Culture

All White Everything: ‘Gods Of Egypt’ Trailer Features Only White Actors, Backlash Ensues

CREDIT: Screenshot, "Gods of Egypt"

Every actor who talks in the trailer for Gods of Egypt, a fantasy epic from Lionsgate about, as you might expect, gods and Egypt, is white.

The trailer, released Tuesday, features the film’s stars: Nikolaj Coster-Waldau (Game of Thrones) as Horus, Gerard Butler (300, a rash of mediocre rom-coms) as Set, Geoffrey Rush (all the Pirates of the Caribbean movies) as Ra, Brenton Thwaites (had to IMDB this one, but he was in Maleficent) as Bek. There is one non-white actor in the main cast: Chadwick Boseman (James Brown in Get on Up and Jackie Robinson in 42) plays Thoth. No one, alas, is of Middle Eastern descent.

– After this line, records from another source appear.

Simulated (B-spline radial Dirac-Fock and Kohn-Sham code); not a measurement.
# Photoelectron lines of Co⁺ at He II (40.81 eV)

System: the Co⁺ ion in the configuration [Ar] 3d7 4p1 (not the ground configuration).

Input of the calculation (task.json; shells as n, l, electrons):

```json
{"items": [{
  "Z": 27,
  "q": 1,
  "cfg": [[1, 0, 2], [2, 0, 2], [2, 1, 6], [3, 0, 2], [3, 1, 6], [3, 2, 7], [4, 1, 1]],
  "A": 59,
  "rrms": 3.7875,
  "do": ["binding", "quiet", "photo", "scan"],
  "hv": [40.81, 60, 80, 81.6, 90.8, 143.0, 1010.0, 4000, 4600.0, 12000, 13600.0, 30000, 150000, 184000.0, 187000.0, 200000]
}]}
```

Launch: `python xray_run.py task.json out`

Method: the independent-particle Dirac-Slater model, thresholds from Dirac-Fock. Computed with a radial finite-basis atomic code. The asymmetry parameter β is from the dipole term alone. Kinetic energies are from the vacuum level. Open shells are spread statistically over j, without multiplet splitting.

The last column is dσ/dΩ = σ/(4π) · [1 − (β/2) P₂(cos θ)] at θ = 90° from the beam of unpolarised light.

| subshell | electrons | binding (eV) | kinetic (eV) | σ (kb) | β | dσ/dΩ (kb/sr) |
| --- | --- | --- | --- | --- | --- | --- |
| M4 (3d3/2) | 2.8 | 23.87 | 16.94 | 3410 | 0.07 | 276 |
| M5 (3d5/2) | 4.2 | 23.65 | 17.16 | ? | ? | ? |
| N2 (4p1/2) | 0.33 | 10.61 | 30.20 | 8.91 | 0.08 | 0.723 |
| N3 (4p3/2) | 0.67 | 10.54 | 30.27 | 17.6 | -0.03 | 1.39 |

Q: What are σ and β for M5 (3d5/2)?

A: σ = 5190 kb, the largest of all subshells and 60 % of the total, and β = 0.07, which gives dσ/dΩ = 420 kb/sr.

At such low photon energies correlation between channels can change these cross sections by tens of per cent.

Audiences are already not pleased; the comments on both the official Facebook and YouTube pages for the trailer are filled with lines like “And yet again Hollywood is trying to white wash history. Ancient Egyptians were not white!” and “I didn’t know Egyptians were so Caucasian” and also “I know at some point even white people have to think ‘ok this is too much.””

Perhaps Lionsgate should have seen this coming, considering the negative response to the Gods of Egypt posters, which were released last Thursday.






In fact, audiences have been expressing disgust at the casting of this movie for months, long before all the publicity materials came out.


If this particular act of whitewashing sounds familiar to you, it is probably because you remember two very recent incidents that were almost identical in nature. Ridley Scott’s 2014 attempt at an epic Exodus: Gods and Kings, which starred Christian Bale as Moses and Joel Edgerton as Egyptian pharaoh Ramses. Edgerton wore bronze face makeup and lots of eyeliner so that he, a blonde-haired, blue-eyed Australian man, could “appear more ethnic.”

Critics quickly accused the film of “cinematic colonialism” (and also of not being very good, but that’s a matter for another day). Cries for a boycott were so loud that those involved in the movie had to respond. Edgerton took a sort-of diplomatic stance — “I do understand and empathize with that position” — but Scott was unmoved.

“I can’t mount a film of this budget, where I have to rely on tax rebates in Spain, and say that my lead actor is Mohammad so-and-so from such-and-such,” he told Variety. “I’m just not going to get it financed. So the question doesn’t even come up.”


Darren Aronofsky’s Noah came out earlier that same year. It, too, boasted an all-white lead ensemble — Russell Crowe, Jennifer Connelly, Emma Watson — and it, too, inspired a wave of criticism for its colorless cast. The excuse that time? According to screenwriter Ari Handel:

From the beginning, we were concerned about casting, the issue of race. What we realized is that this story is functioning at the level of myth, and as a mythical story, the race of the individuals doesn’t matter. They’re supposed to be stand-ins for all people. Either you end up with a Bennetton ad or the crew of the Starship Enterprise. You either try to put everything in there, which just calls attention to it, or you just say, “Let’s make that not a factor, because we’re trying to deal with everyman.”

While Noah and Exodus at least have star power on their side — Crowe, Watson, and Bale are all big names who’ve pulled in big blockbuster money before — Gods of Egypt is more than a little lacking in the wattage department. None of those stars is so famous you could drop their name and watch the money roll in. We’re talking about “the hot guy from Game of Thrones— no, not him, the other hot guy, the incest guy” and “the kid from that Sleeping Beauty reboot.”

Director Alex Proyas has yet to comment on his casting choices.